Tuesday, May 31, 2011

Speaking of Nazis, Let's Discuss Dogs

First, a director sympathized with Hitler in Cannes. Then, a dog nursed baby ligers in a Chinese zoo. Now, in a bizarre instance of synchronicity, a new book reveals that Nazi scientists tried to create an army of talking dogs.

Among his other brilliant initiatives, Hitler opened a number of “animal talking schools” so that dogs could be taught to read, write and speak. Here is an excerpt from a Time article detailing some of the supposed accomplishments of the canine pupils:

An Airedale terrier named Rolf became a mythic figure of the project after teachers said he could spell by tapping his paw on a board (the number of taps represented the various letters of the alphabet). With that skill in hand, he mused on religion, learned foreign languages and even asked a noblewoman, "Can you wag your tail?” Perhaps most outlandish is the claim by his German masters that he asked to serve in the German army because he disliked the French. Another mutt barked "Mein Fuhrer" when asked to describe Hitler. And Don, a German pointer, is said to have imitated a human voice to bark, "Hungry! Give me cakes!" in German.

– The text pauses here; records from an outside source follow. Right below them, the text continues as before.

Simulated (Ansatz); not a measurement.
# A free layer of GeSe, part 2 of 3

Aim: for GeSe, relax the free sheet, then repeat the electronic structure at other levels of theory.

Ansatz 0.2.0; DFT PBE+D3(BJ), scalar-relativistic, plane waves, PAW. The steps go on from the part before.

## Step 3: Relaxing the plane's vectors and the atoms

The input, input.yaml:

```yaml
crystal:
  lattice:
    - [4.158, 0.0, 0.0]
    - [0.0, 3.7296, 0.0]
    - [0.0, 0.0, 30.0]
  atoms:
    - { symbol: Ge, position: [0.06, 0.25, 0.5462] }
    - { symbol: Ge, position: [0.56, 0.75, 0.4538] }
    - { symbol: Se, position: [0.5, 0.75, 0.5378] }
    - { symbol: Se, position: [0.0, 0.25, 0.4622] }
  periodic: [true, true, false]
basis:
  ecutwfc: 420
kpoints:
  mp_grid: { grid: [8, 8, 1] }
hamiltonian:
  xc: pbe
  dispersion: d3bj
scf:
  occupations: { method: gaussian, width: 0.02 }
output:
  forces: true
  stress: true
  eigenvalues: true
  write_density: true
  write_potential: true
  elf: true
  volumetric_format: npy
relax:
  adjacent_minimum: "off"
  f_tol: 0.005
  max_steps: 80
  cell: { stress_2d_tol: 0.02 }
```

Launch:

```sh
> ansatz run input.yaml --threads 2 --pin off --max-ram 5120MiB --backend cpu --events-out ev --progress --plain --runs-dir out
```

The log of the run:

With respect to the late Terence McKenna, I think these events signified the end of Timewave Zero. As if this dog school business wasn’t enough, the article keeps shelling the reader with mind bombs (yes, mind bombs):

Germany's love of dogs may have blinded the Nazis to the outlandish goals of their project. "Part of the Nazi philosophy was that there was a strong bond between humans and nature. They believed a good Nazi should be an animal friend," Bondeson says. "Indeed, when they started interning Jews, the newspapers were flooded with outraged letters from Germans wondering what had happened to the pets they left behind."

I’ve heard of people liking their dog more than their neighbor, but this just takes the concept of animal favoritism to absurd extremes. It seems the Nazis were kind of like a twisted version of PETA on steroids, although some would argue that no qualifiers are necessary in that comparison.

In its conclusion, the article blasts the reader in the face with a final bizarre factoid:

Hitler, a well-known dog-lover, had two German Shepherds named Blondi and Bella. He killed Blondi shortly before killing himself in 1945.